We’ve all seen it, whether in someone else or in ourselves: A woman (or man) falls in love and, somewhere along the way, forgets themselves and fades into half a person.
Someway, somehow, the wants and needs of another human being becomes more important than her own. She disappears into herself or, more accurately, disappears into her new romance, not to return until the initial sense of magic fades.
Falling head-over-heels in love is an exhilarating and exciting feeling, one that’s all too easy to get caught up in whenever we’re lucky enough to recognize the sensation. But while love and partnership can be amazing if you want to have those things, they should never come at the cost of your own sense of self.
We are a generation raised on the words: “You complete me.”
We are a generation raised on the words: “You complete me.” Romantic movies and media have shaped the way we regard and celebrate love. We see the language everywhere: Other half, better half, soulmate. In this world love is seen not just as a wonderful part of life but an achievement necessary to reach a level of full, complete humanity.

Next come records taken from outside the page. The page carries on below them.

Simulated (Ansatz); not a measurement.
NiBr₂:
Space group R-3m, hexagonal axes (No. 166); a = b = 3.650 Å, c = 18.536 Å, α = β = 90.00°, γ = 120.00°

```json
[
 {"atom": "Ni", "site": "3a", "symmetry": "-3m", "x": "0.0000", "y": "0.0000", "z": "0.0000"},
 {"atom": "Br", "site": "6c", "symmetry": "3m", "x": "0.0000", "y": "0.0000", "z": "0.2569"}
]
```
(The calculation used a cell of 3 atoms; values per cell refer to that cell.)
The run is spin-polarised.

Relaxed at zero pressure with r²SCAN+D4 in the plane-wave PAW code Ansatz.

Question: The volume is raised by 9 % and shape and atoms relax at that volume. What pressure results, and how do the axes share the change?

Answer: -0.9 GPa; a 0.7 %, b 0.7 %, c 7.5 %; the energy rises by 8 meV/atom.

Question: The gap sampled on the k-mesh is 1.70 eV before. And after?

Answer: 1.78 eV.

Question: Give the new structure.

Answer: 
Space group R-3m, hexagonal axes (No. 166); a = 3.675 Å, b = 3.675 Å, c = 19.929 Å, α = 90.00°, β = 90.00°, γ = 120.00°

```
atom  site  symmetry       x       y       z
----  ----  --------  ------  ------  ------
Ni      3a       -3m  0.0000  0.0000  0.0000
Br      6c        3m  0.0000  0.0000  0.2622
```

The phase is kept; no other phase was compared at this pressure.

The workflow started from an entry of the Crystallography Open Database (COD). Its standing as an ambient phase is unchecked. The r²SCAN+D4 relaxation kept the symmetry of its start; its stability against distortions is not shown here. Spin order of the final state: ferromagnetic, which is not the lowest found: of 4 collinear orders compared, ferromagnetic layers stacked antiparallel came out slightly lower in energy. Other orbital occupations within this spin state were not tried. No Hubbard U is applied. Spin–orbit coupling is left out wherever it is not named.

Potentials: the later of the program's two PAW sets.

Frankly, I hate this idea. You don’t need a “better half” because you are not half of a person. You are a whole person. A healthy relationship isn’t made of two broken, incomplete halves becoming one. It’s made of two wholes, both fully formed with their own plans and dreams and ideas, choosing to navigate the world together.
And here’s the kicker: Holding on to yourself after falling in love won’t just make you happier down the line—it will also make you a better, more honest partner.
I’ll be the first to confirm that staying in a successful, working marriage is more difficult work than any job I’ve ever had. The people my husband and I were when we married five years ago are not the people we are now, and we’ve had growing pains as our new goals and plans shifted us together in some ways and apart in others.
We change ourselves in ways that make for blissful short-term relationships and difficult long-term ones.
Long-term commitment is never easy, and it’s compounded by the fact that, in the early stages of a relationship, we work really hard to make it look like it is. In those magical first few months and years when your partner can do no wrong, we ignore personality traits that will bother us later (and disguise our own bad habits that will later reemerge), put our own goals on hold to make more time for our partners, and generally change ourselves in ways that make for really blissful short-term relationships and really difficult long-term ones.
Remaining fearlessly ourselves: the good, the bad, the trying-to-untangle-headphones-while-you’re-in-a-rush ugly, might scare off more than a few potential partners who never would have worked out anyway. It might make the initial phases of dating scarier and more vulnerable, and it might make it seem more difficult to find someone special in the first place. But then you can rest easy knowing that the ones who stick around are the ones who are truly compatible with the real you.
Some things to remember:
1. Remember your goals.
While it’s natural for your goals to fluctuate and change as you re-envision a shared future with someone else, remember that it’s OK (and necessary) to have goals that extend outside of your relationship. You owe it to yourself not to get complacent after settling down.
2. Make family and friends a priority.
When you start a new relationship, it’s too easy to leave your family and friends in the dust. As you start seeing someone new, double your effort to maintain connections with loved ones. Ask yourself, “Am I saying ‘no’ to them more than ‘yes’?”
3. Have your own hobbies.
You don’t need to have everything in common with your partner. I will repeat: You don’t need to have everything in common with your partner. You might like reading while he or she prefers video games. You might be an outdoor person while he or she likes staying inside. Sure, these things can help you determine if you’re truly compatible or not, but it’s perfectly healthy for aspects of your lives and interests to exist independently from one another. It’s far more important to be honest and supportive of each other than it is for you to both like camping. I promise.